When he wakes, he is shaken, not because something new has appeared, but because what was present had gone unseen. “Surely the Lord is in this place, and I did not know it.” It is hard to see without looking. Kushner renders that second I in lowercase, i, not to diminish it, but to confess it. It is the small, humbled self that finally sees.
Murdoch did not use the term God, instead referring to “the sovereignty of Good.” Still, her view aligns with Kushner’s: most of the time, we are too absorbed in ourselves to notice what matters. A crisis or a dream, such as Jacob’s, can break that spell.
For all our guilt and fear, we are not alone and, like Jacob, are loved beyond measure. Murdoch lived true to that sovereignty against the spirit of the times.

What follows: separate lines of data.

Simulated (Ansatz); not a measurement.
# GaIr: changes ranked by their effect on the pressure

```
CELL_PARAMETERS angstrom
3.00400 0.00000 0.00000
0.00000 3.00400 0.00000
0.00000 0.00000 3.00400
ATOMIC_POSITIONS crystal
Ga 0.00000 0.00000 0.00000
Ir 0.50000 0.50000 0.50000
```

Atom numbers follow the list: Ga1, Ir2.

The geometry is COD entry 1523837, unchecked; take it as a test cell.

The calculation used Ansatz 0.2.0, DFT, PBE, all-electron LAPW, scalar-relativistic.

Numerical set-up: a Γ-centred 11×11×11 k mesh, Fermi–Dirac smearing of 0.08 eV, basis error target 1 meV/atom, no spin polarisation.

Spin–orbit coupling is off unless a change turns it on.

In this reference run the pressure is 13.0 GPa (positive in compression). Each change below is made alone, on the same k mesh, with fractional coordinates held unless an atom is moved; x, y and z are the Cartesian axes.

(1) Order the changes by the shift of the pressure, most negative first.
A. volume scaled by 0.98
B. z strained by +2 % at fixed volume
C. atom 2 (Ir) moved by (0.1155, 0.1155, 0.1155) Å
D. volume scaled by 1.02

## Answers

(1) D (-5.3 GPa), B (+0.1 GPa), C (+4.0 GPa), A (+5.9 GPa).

We do wrong because we see wrongly.
Most truths are not hidden; they are unseen.
Love is the discipline of seeing what is there.
Notes and reading
Iris Murdoch (1919–1999) taught philosophy at Oxford and wrote more than two dozen novels, winning the Booker Prize in 1978. Her philosophical work draws on Plato and is influenced by the French philosopher and mystic Simone Weil’s reflections on attention.
Murdoch is best known for The Sovereignty of Good (1970). For her, evil arises from the ego's distortions of reality; goodness requires learning to see justly. Her central concept is "unselfing"—the ego's grip on perception loosening until the self sees clearly by getting out of its own way. Just attention (her key term) is how that happens. The French aphorist Joseph Joubert (1754–1824) anticipated something close: "Truths are not created, they exist; one can only see them, disentangle them, discover them, and expose them." The Notebooks of Joseph Joubert, ed. Paul Auster (2005), 28.
Murdoch believed fiction can show moral life more clearly than abstract argument, and her novels often reveal a yearning for the spiritual in a post-theistic age. The Bell (1958) is a striking example, showing how idealism, jealousy, and spiritual longing mingle in ordinary life.
Gravity and Grace — Simone Weil (2002). Reflections on suffering, attention, and divine reality. Its austere spiritual vision strongly influenced Murdoch’s understanding of attention as a moral, and almost religious, discipline.
Where Weil sees grace creating and filling the “void,” Murdoch emphasizes attention directed toward what is already present.
Grace and Necessity: Reflections on Art and Love — Rowan Williams (2006). A former Archbishop of Canterbury and major Anglican theologian, Williams treats art and love alike as disciplines of truthful attention to reality rather than projections of the self, a vision that closely parallels Murdoch's "unselfing."
God Was in This Place & I, i Did Not Know, 25th Anniversary Edition, Rabbi Lawrence Kushner (2016). A meditation on the biblical story of Jacob’s dream, exploring how the sacred often goes unnoticed in ordinary life. Kushner, a widely read teacher of Jewish spirituality, reflects on presence, perception, and the spiritual dimensions of paying attention, a theme that resonates with Murdoch’s “just attention.”
For the spiritually adventurous: With thanks to Addison Hodges Hart (The Pragmatic Mystic). “Hesychasm”: the forgotten discipline of interior silence, not quietism, not mere technique, but trained attention toward God, whom rationalism has long insisted we can only approach through the mind. Palamas (Triads, 14th c.) held otherwise: reason illuminates; it does not unite. Murdoch would recognize the move: the self stepping aside so that reality can be seen. See Nikolai Gerasimov, Orthodox Christianity (3/12/2026).


The last three sentences here--marvelous aphorisms--sum up and add to this strong reflection. The three build well, too. I wouldn't have received as much from the third one if I hadn't thought out the second one a good deal.
I should read more about Murdoch's concept of "the sovereignty of Good." It sounds helpful as a way of understanding how Good works as life's framework, despite everything. Good's sovereignty may have something to do with your point from Palamas: ". . . the self stepping aside so that reality can be seen."